Wally, 1913 © Uni Mainz
Have you ever been to an exhibition and did not want to leave without your favourite piece of art? I made this experience recently when I walked into the rooms of Vienna’s Albertina gallery where Egon Schiele is currently on display.
Nude Schiele, 1910 © Uni Mainz
Schiele is gorgeous. I once again fell in love with this eminent Austrian expressionist. But I think I have to confess that I have a problem when it comes to early 20th century art. I might fall under the label of ‘expressionist junkie’, especially when it comes to Egon Schiele, who was an outcast in Austria while still alive.
Friendship, 1913 © Uni Mainz
It’s a feeling difficult to resist: If you take a deep breath and fill up your lungs to capacity, then hold it, feel your throat stiffening, your heart pumping, and your blood thickening it’s the kind of feeling you’ll get when looking at the important loans from all over the world. It’s something like… something like love at first sight! No no, I’m not going to further describe the startling emotional power, creative energy and passion that emanate from Egon Schiele’s work of art. I know there are many others who can do so much better.
Egon Schiele, nude self portrait, 1916 © Albertina
Perhaps you’re a connoisseur? A collector of art? Actually, I met one at the exhibition. And I couldn’t help noticing how he changed when he talked about his collection. His eyes and voice were softening as he described a beloved piece of art as fondly as if he was speaking of a child or pet. This affection was even more evident when he started to talk about his first pieces of art he ever acquired. It appears that most people buy art quite simply because they fall in love with it. Have you ever experienced such? Well, do have a look at the current Schiele exhibition in Vienna’s Albertina and illumination will come, regardless of taste…
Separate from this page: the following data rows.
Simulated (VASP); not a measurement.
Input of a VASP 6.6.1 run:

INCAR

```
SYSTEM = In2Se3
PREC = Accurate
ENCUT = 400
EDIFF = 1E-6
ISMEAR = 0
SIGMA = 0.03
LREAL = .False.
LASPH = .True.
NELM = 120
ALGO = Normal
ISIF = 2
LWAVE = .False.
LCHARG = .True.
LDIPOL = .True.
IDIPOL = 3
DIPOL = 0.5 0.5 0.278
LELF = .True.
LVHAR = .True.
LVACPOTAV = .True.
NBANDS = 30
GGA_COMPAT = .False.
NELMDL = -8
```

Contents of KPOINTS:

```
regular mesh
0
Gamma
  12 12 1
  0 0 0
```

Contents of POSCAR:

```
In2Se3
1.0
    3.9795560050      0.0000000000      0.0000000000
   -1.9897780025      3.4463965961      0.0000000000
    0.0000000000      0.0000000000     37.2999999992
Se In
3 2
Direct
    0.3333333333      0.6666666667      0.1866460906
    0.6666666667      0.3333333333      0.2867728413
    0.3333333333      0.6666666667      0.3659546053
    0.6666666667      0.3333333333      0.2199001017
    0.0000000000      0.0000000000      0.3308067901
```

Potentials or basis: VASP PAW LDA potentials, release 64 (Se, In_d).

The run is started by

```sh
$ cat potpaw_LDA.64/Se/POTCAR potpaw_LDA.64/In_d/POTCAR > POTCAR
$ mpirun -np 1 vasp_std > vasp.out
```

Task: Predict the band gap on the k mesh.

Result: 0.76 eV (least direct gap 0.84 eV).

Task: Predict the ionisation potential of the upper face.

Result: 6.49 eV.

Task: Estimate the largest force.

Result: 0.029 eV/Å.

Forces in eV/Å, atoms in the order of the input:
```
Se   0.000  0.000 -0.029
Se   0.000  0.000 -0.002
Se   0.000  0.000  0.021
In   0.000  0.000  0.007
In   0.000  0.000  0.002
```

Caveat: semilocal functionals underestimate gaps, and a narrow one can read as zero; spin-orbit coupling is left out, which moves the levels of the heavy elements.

From December 7, 2005, through March 19, 2006, Vienna’s Albertina devotes a comprehensive exhibition to Egon Schiele. More than 170 of his works from the collection of the Albertina are complemented by about 80 important loans from all over the world. For the first time, Schiele’s important drawings are shown in a comprehensive way: you can admire the self-portraits, nudes, portraits and landscapes from the beginning of the career of an artist who was surrounded by scandal, from his time at the Vienna Academy to his early death at the age of 28 in 1918.